Unable to persuade North Korea to halt its nuclear programs, the UN Security Council has decided to exert more pressure on the regime of Kim Jong Un in the form of fresh sanctions. Pyongyang was not deterred by the earlier range of sanctions and had gone ahead with its programs to build its nuclear weapons in total defiance of the world’s sentiments.

The new sanctions are believed to be a retaliatory action for its controversial nuclear programs that has kept the United States on the edge because of Kim’s threat of launching an ICBM that could target the mainland of America.

Aim of the new measures

Sky News reports that the main object of the new measures would be to ban export of specific products from North Korea. This is expected to have a major impact on its economy because it could deprive the country of revenue to the extent of around $1bn which is believed to be approximately one third of its export earnings.

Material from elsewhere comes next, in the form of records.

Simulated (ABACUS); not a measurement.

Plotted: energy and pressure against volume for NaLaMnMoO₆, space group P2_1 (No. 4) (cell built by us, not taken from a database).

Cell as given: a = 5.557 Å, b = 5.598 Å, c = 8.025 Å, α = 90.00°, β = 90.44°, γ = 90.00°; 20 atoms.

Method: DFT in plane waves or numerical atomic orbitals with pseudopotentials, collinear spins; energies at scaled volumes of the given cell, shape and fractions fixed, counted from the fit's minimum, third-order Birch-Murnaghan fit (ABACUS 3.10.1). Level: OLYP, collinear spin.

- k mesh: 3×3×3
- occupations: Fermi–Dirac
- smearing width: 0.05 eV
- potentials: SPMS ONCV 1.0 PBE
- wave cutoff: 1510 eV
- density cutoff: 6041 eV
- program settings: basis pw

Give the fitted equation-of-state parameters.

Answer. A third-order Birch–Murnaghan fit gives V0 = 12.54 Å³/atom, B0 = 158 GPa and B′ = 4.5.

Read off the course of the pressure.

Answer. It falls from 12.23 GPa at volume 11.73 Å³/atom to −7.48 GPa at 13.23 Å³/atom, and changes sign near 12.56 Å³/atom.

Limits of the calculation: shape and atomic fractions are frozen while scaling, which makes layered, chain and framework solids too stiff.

The products that would come under the purview of the sanctions are coal, iron and iron ore, lead and lead ore, fish and seafood. Apart from these, it would not be able to send across more number of workers overseas. This, in turn, will be a matter of concern for Pyongyang because those North Koreans who work in other countries have to remit a major portion of their earnings back home to fill the coffers of the regime.

This is another source of revenue for it to finance its nuclear programs.

In addition to the above, the axe will fall on joint ventures – it will prohibit starting of new joint ventures and also ban fresh investment in existing joint ventures. Moreover, some officials and the country's main foreign exchange bank have been added to the blacklist, but oil deliveries have been spared.

Will the fresh sanctions deliver the goods?

North Korea has got used to bans and, in spite of six rounds of sanctions already imposed on it over the years by the UN Security Council, has carried on with its nuclear programs. It has tested its missiles at regular intervals and have claimed gradual improvement in their performances.

It has also announced that its ICBM could strike the United States. Obviously it has mastered the art of just how to circumvent the sanctions and pursue its agenda.

US ambassador to the UN Nikki Haley has termed the sanctions as penalties against the regime, while UK ambassador to the UN, Matthew Rycroft, has cautioned that the nuclear ambitions of Kim Jong Un could be "catastrophic for the world".

President Donald Trump had wanted China to play a more proactive role to convince Kim Jong Un to shelve his nuclear ambitions. His logic was that China has huge business dealings with North Korea, and Chinese President Xi Jinping could use that leverage to reduce tension in the Korea peninsula. There is no indication of whether that is likely to happen and the effectiveness of the new measures will depend largely on the strategies of China.